Can politics save us?
Environmental advocacy and concern, like promises made by politicians ahead of elections, seems to amount to nothing: little if any concrete actions result. Chris Chatteris SJ questions how long governments and their citizens, and especially people of faith who preach the seriousness of the problem, can only pay lip service.
We have to read the signs of the times even when they are as ominous as they are today. René Girard’s dictum that ‘politics can no longer save us’ seems to be coming to pass. Yet another political strongman has made it into office, this time in Brazil and he has the approval of US National Security Advisor John Bolton.

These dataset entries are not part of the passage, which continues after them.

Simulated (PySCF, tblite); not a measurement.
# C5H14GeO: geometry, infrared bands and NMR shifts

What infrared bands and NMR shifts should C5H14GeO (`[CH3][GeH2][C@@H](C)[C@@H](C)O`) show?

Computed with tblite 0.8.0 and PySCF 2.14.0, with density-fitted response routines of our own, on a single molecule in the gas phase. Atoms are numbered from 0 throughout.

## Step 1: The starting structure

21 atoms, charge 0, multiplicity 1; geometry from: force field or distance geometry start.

Brazil evokes reflection on BRICS and whether that political structure of which we are part, can save South Africa.
Independent Newspapers seems to think so, giving as it does, ample space for member states China, Russia and India to express their views. Being part of an alternative trading zone is all very well but the present leadership line-up in that bloc would surely make our own president, Cyril Ramaphosa, wince uncomfortably. Imagine being in a group photograph with a latter-day, minority-suppressing emperor, a thug who kills his political enemies with nuclear material and nerve agents, a climate-change denying neo-fascist and a religious strongman. If these are our saviours, then God help us.
Other would-be saviours, from whom we should invoke the protection of the Lord, are the King of Saudi Arabia and the Presidents of Turkey and the Philippines. Meanwhile in Europe the Brexit fiasco trundles on, and the most grown-up, democratic politician, Angela Merkel, is about to step down.
The question mark over politics is spilling onto the streets. In the UK, an organisation called Extinction Rebellion, led by a group of scientists, believes that the failure of politicians to respond adequately to climate change constitutes a breakdown of the social contract between them and the electorate. Rather than do what they are elected to do or even respond to the polls that show that people want rapid and radical action, they do homage to the energy and oil companies that helped them into office. They either do nothing or they slow down the transition to climate-friendly energy to enable their wealthy friends to maximise their profits. Extinction Rebellion argues, therefore, that direct street action and mass civil disobedience are the only possible ways forward. Some have already been arrested. Their strategy is to ensure that more of their members are put behind bars.
Extinction Rebellion has not abandoned politics per se, but the members point to a serious breakdown in the effectiveness of democracy. It’s hard not to agree: if politicians do not take a clear lead immediately, we are in danger of completely trashing our planet and driving ourselves to extinction. All the latest scientific reports are telling us this and yet politicians continue to play politics, fiddling while the world burns.
The traditional counter-argument here, of course, is that we get the governments we deserve. Perhaps. If Girard is right that humanity is in the process of sacrificing on the altar of consumerism, the environment on which it depends for its very survival, the pressing moral question is to what extent we are part of that, as a body and as members of the body.
Pope Francis has written in Laudato Si’ about the need for an ecological conversion. In the context of this discussion this must mean a conversion on the part of our leaders, a call to come to their senses and urgently address this issue of the very survival of humanity along with the ‘infrastructure of life’ which supports us. Whether they are re-elected should be a very secondary consideration.
Our own Church leadership is also under the spotlight here, in my view. It is not all that obvious that we clergy and religious pay much more than lip service to Laudato Si’ and the pope’s lead. Have we even thought about how to mirror the encyclical in real life and give an example to the people of God? Have we, to put it very concretely and specifically, asked ourselves how we can moderate and perhaps eliminate our present carbon-careless lifestyle?
It seems incumbent on the Church, led by its pastors, to undergo this ecological conversion, for that common good about which we speak and write so much. And it is instructive to note that there is a number of prominent secular figures out there who appear to have been converted before us: journalists and activists who, as a matter of principle, are vegetarians, do not have private transport and who rarely or never fly.